Lagarde warns against 'low-growth trap'
September 1, 2016Forceful economic reforms are needed in the face of global economic weakness and calls for isolationism, IMF Managing Director Lagarde said on Thursday, in a challenge to Group of 20 leaders as they prepare to gather in China this weekend.
"This meeting comes at an important moment for the global economy," Lagarde said. "The political pendulum threatens to swing against economic openness, and without forceful policy actions, the world could suffer from disappointing growth for a long time."
Lagarde also noted that as of 2016, global economic growth had stagnated for five years below the 3.7 percent average that prevailed between 1990 and 2007. The weak global growth, coupled with rising economic inequality, "is feeding a political climate in which reforms stall and countries resort to inward-looking policies," she pointed out.
The comments come ahead of this year's G20 summit, which will take place from Sunday in the Chinese city of Hangzhou.
No breakthroughs expected
But analysts say the summit is unlikely to achieve a breakthrough, given that it occurs in the absence of a crisis which could prod governments to take action.
Lagarde said the world faced a "low-growth trap" - high debt, weak demand, eroding work forces and labor skills, weakening incentives for investment and slowing productivity.
The Washington-based IMF said average growth rates in the G20 member countries of 1.5 percent look to remain a percentage point below long-term averages in the medium term.

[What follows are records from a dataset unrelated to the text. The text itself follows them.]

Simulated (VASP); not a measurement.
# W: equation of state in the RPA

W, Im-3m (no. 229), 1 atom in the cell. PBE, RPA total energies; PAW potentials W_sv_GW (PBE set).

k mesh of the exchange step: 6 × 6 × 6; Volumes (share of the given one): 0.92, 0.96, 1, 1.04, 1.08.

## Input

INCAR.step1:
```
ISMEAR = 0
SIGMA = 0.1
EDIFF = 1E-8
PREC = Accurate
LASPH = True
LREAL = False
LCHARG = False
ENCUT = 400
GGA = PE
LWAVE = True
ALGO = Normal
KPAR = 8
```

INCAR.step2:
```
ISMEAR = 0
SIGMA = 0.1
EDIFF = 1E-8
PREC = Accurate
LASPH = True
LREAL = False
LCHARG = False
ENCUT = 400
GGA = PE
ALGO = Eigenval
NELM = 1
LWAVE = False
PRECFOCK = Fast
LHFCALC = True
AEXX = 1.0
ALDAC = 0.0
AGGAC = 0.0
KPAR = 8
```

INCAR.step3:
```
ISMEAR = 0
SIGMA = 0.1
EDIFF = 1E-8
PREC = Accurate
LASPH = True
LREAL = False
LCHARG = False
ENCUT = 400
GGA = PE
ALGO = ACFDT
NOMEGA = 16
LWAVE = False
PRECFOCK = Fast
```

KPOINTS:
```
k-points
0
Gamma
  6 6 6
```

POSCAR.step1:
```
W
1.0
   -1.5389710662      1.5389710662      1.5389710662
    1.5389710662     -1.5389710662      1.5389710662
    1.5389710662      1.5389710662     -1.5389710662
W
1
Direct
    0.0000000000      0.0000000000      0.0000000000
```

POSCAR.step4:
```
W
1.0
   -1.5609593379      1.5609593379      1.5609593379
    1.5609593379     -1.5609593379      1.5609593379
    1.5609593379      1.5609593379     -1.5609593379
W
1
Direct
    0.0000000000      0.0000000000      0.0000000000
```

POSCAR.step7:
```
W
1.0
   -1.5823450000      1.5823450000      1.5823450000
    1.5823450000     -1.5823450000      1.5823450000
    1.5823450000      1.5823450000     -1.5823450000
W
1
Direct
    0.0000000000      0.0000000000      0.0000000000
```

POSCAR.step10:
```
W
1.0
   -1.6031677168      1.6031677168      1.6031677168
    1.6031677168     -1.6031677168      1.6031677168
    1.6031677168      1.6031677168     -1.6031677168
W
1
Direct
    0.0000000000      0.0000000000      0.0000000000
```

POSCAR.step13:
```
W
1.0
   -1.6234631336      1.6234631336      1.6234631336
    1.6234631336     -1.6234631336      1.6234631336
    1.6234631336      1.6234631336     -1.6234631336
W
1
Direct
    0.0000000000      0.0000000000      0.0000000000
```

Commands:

US growth would also likely be weaker than previously expected in 2016, IMF economists said in a report. The report's chief author, IMF economist Helge Berger, told reporters in Washington the organization expected to downgrade its US growth forecast in light of the poor performance seen in the first half of this year.
US President Barack Obama, meanwhile, will use the trip to Asia to promote a 12-nation Pacific trade deal that is also facing strong headwinds amid a rising anti-trade sentiment.